Archrock Partners Reports Fourth-Quarter and Full-Year 2015 Results

  • Full-year 2015 EBITDA, as further adjusted, of $315.5 million, up from $280.2 million in full year 2014
  • Distributable Cash Flow coverage of 1.17x for fourth quarter 2015

HOUSTON--()--Archrock Partners, L.P. (NASDAQ:APLP) today reported EBITDA, as further adjusted (as defined below), of $75.3 million for the fourth quarter 2015, compared to $78.2 million for the third quarter 2015 and $80.5 million for the fourth quarter 2014. Distributable cash flow (as defined below) was $46.3 million for the fourth quarter 2015, compared to $45.2 million for the third quarter 2015 and $53.4 million for the fourth quarter 2014.

Revenue was $161.4 million for the fourth quarter 2015, compared to $163.3 million for the third quarter 2015 and $161.1 million for the fourth quarter 2014.

Net income, excluding certain items, for the fourth quarter 2015 was $16.3 million, or $0.19 per diluted limited partner unit, compared to net income, excluding certain items, of $18.7 million, or $0.23 per diluted limited partner unit, for the third quarter 2015, and $23.8 million, or $0.36 per diluted limited partner unit, for the fourth quarter 2014. In the fourth quarter 2015, excluded items include a non-cash goodwill impairment of $127.8 million and a non-cash long-lived asset impairment of $26.5 million.

EBITDA, as further adjusted, was $315.5 million for 2015, compared to $280.2 million for 2014. Distributable cash flow totaled $190.7 million in 2015, compared to $177.6 million in 2014.

Revenue was $656.8 million for 2015, compared to $581.0 million for 2014. Net income, excluding certain items, for 2015 was $83.0 million, or $1.09 per diluted limited partner unit. Net income, excluding certain items, for 2014 was $77.7 million, or $1.18 per diluted limited partner unit. In 2015, excluded items include a non-cash goodwill impairment of $127.8 million, a non-cash long-lived asset impairments of $39.0 million, and expensed acquisition cost of $0.3 million.

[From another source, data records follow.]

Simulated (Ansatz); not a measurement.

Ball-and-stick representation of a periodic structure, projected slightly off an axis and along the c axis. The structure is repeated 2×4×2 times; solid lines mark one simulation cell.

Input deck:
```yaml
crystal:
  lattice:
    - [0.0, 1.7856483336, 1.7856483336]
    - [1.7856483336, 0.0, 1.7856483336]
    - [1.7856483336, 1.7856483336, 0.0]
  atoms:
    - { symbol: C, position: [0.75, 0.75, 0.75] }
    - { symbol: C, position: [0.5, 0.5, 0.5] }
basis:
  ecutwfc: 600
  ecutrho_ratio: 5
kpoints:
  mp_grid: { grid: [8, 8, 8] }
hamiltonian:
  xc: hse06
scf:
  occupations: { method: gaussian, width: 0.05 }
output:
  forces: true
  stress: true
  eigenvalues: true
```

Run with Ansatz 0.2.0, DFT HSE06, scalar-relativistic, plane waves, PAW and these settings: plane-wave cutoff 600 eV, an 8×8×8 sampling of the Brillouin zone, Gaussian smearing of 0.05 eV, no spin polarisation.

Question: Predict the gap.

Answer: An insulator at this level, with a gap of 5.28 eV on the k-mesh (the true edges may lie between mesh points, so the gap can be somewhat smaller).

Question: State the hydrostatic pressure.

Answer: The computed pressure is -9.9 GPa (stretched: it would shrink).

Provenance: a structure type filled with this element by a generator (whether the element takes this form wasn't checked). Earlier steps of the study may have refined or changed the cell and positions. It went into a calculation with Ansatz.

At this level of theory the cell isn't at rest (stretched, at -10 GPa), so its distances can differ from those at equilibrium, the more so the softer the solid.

“In the fourth quarter, Archrock Partners performed well and continued to demonstrate the relative stability of our production-related services business despite the difficult market environment,” said Brad Childers, Chairman, President and Chief Executive Officer of Archrock Partners’ managing general partner. “Going forward, we are highly focused on cost management and working with our customers to maintain operating horsepower through this challenging period.”

For the fourth quarter 2015, Archrock Partners’ quarterly cash distribution was $0.5725 per limited partner unit, or $2.29 per limited partner unit on an annualized basis. The fourth-quarter 2015 distribution was unchanged from the third-quarter 2015 distribution and $0.015 higher than the fourth-quarter 2014 distribution of $0.5575 per limited partner unit.

Conference Call Details

Archrock, Inc. and Archrock Partners, L.P. will host a joint conference call on Thursday, Feb. 25, 2016, to discuss their fourth-quarter 2015 financial results. The call will begin at 11:00 a.m. Eastern Time.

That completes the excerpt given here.